ARRANGEMENT IN GREY AND BLACK is made by James Abbot McNeill Whistler(1834-1903).

Whistler was born in Massachusetts. His father, Major George Washington Whistler, who had graduated from West Point, was a civil engineer. His mother Anna McNeill came from an aristocratic southern family. When he was nine the family moved to Russia where his father was building a railroad. Six years later his father died and the family returned to America.

James himself entered West Point, but dropped out in his third year when he failed to pass a chemistry exam. He was later quoted as saying, "Had silicon been a gas I would have been a 'Major-General'."

He worked for a while as a draftsman drawing maps, but he got in trouble for drawing pictures in the margins of the maps. He finally decided to just pursue art, and in 1855 he sailed to Paris. He was to never return to America.

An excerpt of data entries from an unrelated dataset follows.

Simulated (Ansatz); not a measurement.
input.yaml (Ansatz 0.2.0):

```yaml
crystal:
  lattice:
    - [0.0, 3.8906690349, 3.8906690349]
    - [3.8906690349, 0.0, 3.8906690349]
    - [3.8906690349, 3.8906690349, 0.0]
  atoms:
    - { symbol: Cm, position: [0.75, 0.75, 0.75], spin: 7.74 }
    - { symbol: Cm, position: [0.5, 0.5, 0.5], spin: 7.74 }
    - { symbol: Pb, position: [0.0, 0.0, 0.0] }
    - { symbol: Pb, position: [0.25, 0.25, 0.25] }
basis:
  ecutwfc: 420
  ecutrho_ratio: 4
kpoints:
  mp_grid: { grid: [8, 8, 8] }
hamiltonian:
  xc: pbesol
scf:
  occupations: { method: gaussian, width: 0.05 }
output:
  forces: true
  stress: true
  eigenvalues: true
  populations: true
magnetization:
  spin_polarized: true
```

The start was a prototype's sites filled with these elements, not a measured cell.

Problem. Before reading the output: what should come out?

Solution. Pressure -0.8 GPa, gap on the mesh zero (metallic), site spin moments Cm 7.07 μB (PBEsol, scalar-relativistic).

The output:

His first successful showing in Paris was at an exhibit of independent artists. The painting was called "
Symphony in White No. 2 The White Girl".

He moved to London. He began to use musical terms to name his paintings; words such as "Arrangements", "Harmonies", "Symphonies", "Nocturnes", "Notes", and "Caprices".

He studied in Venice for a year or so and made a series of etchings there. He returned to London. Some people ridiculed his work and did not take him seriously as an artist. When he was in public, he appeared to be a careless, idle person, but when he went to work in his studio, he was just the opposite.

In 1888 he married a widow, Beatrix Godwin. Eight years later she died and he was devastated. In 1903 he became ill and died.

The portrait of Whistler's mother was almost rejected when he first presented it, but it has become a much-loved portrait in America. It was used on a postage stamp in 1934 to commemorate Mother's Day. He called the painting An Arrangement in Grey and Black. He didn't want people to just think of it as his mother, but he wanted her to represent all aging mothers. He kept the painting in his home for many years and finally offered it to the French government for the price of 120 pounds.

( Whistler's Mother is to be on display at the Boston Museum of Fine Arts during the summer of 2006, on loan from the Musee d'Orsay in Paris, France. It is appraised at about $30 million.)